United States District Court, D. South Carolina
December 31, 2014
Raymond Edward Chestnut, Plaintiff,
J. Comstock, discipline hearing officer, in her individual capacity, Defendant.
SHIVA V. HODGES, Magistrate Judge.
Plaintiff Raymond Edward Chestnut, proceeding pro se and in forma pauperis, filed this action pursuant to 42 U.S.C. § 1983 and Bivens v. Six Unknown Agents of Federal Bureau of Narcotics, 403 U.S. 388 (1971). Plaintiff sues J. Comstock, a Bureau of Prisons discipline hearing officer, in her individual capacity ("Defendant") for allegedly not providing him due process. This matter comes before the court on (1) Plaintiff's motion to amend the amended complaint [ECF No. 29] and (2) Plaintiff's failure to respond to Defendant's motion to dismiss/summary judgment [ECF No. 24]. Pursuant to the provisions of 28 U.S.C. § 636(b) and Local Civ. Rule 73.02(B)(2)(d) (D.S.C.), this matter has been referred to the undersigned for all pretrial proceedings.
I. Motion to Amend
In his motion to amend his complaint, Plaintiff alleges that "there are different facts, to include, a new legal claim that Plaintiff would like to file." [ECF No. 29 at 1]. Plaintiff alleges that he "did not possess the information needed prior to the initial complaint." Id. However, Plaintiff provides no proposed amended complaint and no disclosure of the purported facts or nature of the new legal claim he wishes to pursue. "[L]eave [to amend] shall be freely given when justice so requires." Fed.R.Civ.P. 15(a). "A motion to amend should be denied only when the amendment would be prejudicial to the opposing party, there has been bad faith on the part of the moving party, or the amendment would be futile." HCMF Corp. v. Allen, 238 F.3d 273, 276 (4th Cir. 2001) (internal quotation marks omitted); see also Gordon v. Leeke, 574 F.2d 1147, 1152-53 (4th Cir. 1978) (a pro se litigant is entitled to the opportunity to amend his pleadings if he has alleged a potentially meritorious cause of action). Here, without a proposed amended complaint containing all of Plaintiff's allegations in this case, the undersigned is unable to evaluate whether amendment is appropriate. Therefore, Plaintiff's motion [ECF No. 29] must be denied without prejudice.

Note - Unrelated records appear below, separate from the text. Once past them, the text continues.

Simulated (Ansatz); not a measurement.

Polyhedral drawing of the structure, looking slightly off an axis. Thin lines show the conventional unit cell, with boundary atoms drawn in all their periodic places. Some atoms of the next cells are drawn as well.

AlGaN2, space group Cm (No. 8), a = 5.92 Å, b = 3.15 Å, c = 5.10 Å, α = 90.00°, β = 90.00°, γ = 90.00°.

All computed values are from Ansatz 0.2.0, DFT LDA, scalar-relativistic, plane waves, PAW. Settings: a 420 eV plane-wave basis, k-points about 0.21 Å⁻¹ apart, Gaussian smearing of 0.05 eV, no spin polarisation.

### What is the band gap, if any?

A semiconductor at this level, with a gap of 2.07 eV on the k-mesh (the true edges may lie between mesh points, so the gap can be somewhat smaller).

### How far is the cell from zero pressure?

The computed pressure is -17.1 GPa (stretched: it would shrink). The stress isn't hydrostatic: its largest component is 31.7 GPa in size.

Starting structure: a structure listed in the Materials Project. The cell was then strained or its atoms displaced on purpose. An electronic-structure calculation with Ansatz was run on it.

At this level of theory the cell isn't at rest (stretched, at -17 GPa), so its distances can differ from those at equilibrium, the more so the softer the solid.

II. Plaintiff's Failure to Respond to Defendant's Motion for Summary Judgment
Defendant filed a motion to dismiss/summary judgment on November 18, 2014. [ECF No. 24]. As Plaintiff is proceeding pro se, the court entered an order pursuant to Roseboro v. Garrison, 528 F.2d 309 (4th Cir. 1975), on November 19, 2014, advising him of the importance of the motion and of the need for him to file an adequate response. [ECF No. 25]. Plaintiff was specifically advised that if he failed to respond adequately by December 29, 2014, Defendant's motion may be granted.
Plaintiff is directed to advise the court whether he wishes to continue with this case and to file a substantive response to the arguments in Defendant's motion to dismiss/summary judgment by January 30, 2015. Plaintiff is further advised that if he fails to respond, this action will be recommended for dismissal with prejudice for failure to prosecute. See Davis v. Williams, 588 F.2d 69, 70 (4th Cir. 1978); Fed.R.Civ.P. 41(b).
IT IS SO ORDERED.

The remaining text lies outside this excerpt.